Eventbrite, an online service where users create, share, and sell tickets for all types of events, announced June 18 that they have issued tickets and registrations equaling $1 billion in sales for its clients.
Eventbrite users have issued over 60 million tickets worldwide to date. According to CEO and co-founder Kevin Hartz, in January 2009 Eventbrite helped its event organizers issue $100 million in tickets, in December 2010 that number grew to $400 million, and now the company has reached $1 billion.
Launched in 2006 as an easy-to-use, self-service platform, the service enables users to create, market, and sell tickets to events of all sizes and types like conferences, classes, fundraisers, concerts, and social events. Eventbrite makes it easy for users to customize their event page, manage tickets and registration, setup payment processing, customize the checkout process, refund an order, and view a report of processed orders, among other services. Event organizers can also use Eventbrite to promote their event by sending out an email invitation, selling tickets on their website, or publishing the event to social networking sites.

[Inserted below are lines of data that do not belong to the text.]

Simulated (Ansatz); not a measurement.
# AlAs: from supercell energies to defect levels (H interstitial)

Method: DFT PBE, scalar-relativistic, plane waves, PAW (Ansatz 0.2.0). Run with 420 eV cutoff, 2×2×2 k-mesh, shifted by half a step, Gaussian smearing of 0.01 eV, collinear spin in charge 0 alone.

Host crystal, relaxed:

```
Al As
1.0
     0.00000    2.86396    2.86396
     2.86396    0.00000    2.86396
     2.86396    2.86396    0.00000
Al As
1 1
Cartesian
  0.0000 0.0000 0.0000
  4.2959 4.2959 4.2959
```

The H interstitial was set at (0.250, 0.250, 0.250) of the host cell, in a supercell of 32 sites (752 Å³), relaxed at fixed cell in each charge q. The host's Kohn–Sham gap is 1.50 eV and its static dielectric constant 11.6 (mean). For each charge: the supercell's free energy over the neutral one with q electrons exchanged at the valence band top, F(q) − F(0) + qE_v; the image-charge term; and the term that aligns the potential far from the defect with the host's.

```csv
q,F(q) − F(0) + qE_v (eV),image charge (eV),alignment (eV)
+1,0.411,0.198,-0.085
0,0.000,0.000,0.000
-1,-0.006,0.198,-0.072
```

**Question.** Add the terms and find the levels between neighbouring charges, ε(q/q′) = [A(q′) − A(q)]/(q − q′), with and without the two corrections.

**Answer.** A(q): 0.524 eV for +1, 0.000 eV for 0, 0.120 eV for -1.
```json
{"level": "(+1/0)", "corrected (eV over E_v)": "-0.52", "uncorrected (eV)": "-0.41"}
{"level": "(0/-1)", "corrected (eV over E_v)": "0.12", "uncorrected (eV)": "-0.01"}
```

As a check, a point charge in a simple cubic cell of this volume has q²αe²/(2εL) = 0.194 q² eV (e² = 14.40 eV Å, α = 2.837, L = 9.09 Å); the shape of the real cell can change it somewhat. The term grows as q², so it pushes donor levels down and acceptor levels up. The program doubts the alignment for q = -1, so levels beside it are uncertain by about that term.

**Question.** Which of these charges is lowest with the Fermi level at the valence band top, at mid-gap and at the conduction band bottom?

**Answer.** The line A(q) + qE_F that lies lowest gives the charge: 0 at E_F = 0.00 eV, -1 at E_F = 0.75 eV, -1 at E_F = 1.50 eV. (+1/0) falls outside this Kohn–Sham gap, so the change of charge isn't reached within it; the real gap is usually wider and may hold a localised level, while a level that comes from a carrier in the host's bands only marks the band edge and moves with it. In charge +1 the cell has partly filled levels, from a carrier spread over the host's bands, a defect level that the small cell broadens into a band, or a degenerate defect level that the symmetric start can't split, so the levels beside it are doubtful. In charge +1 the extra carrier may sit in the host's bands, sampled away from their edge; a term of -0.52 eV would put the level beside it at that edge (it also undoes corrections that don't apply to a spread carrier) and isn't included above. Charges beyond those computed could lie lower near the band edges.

Vanessa Hope Schneider, senior public relations manager for Eventbrite, told TicketNews in a recent email that the company utilized social media integration from a very early stage, allowing event organizers and ticketbuyers to share event information and ticket purchases on Facebook, Twitter, and LinkedIn. Based on a social commerce study conducted by Eventbrite, when an attendee shares event information on Facebook, it results in an additional $2.52 in ticket sales.
In addition to their all-in-one platform and social media integration, Eventbrite’s CEO Hartz attributes the company’s growth to several international launches and additions such as their mobile box office At The Door. According to the June 18 press release, the company’s top markets are the United States, the United Kingdom, Canada, Australia, and the Netherlands.
Eventbrite’s mobile box office At The Door allows organizers to sell tickets and merchandise the day of the event using an iPad interface. Users can also accept major credit cards by attaching a card reader and print tickets right on the spot using a mobile printer. Eventbrite’s Entry Manager is a free app that organizers can use to scan tickets.
The online ticketing platform has also developed an app geared toward the ticketbuyer. The Eventbrite Mobile App is a free app that attendees can use to pull up their ticket on their phone, view event information and directions, and share event details with friends to encourage them to attend.
Eventbrite is free for organizers who are creating a free event. If tickets are being sold online, users are charged 2.5 percent plus $0.99 per ticket in addition to processing fees. For users who wish to sell tickets at the door using Eventbrite’s At The Door service, only 3 percent of the ticket value is charged when using credit card processing.
Eventbrite events were created in over 170 countries in 2011 alone and that number continues to grow. The online ticketing platform strives to deliver their service to a global audience in places like Canada, Australia, New Zealand, the UK, Spain, and France. “We are always excited to watch the gross ticket sales figures, because really these numbers measure the achievements of our customers,” said president and co-founder Julia Hartz. “When Kevin and I founded Eventbrite with our CTO Renaud Visage, we focused on making payments easy to collect for anyone hosting an event. We believe in the importance of offline gatherings, and we’re thrilled to help bring communities of people together who share an interest or passion.”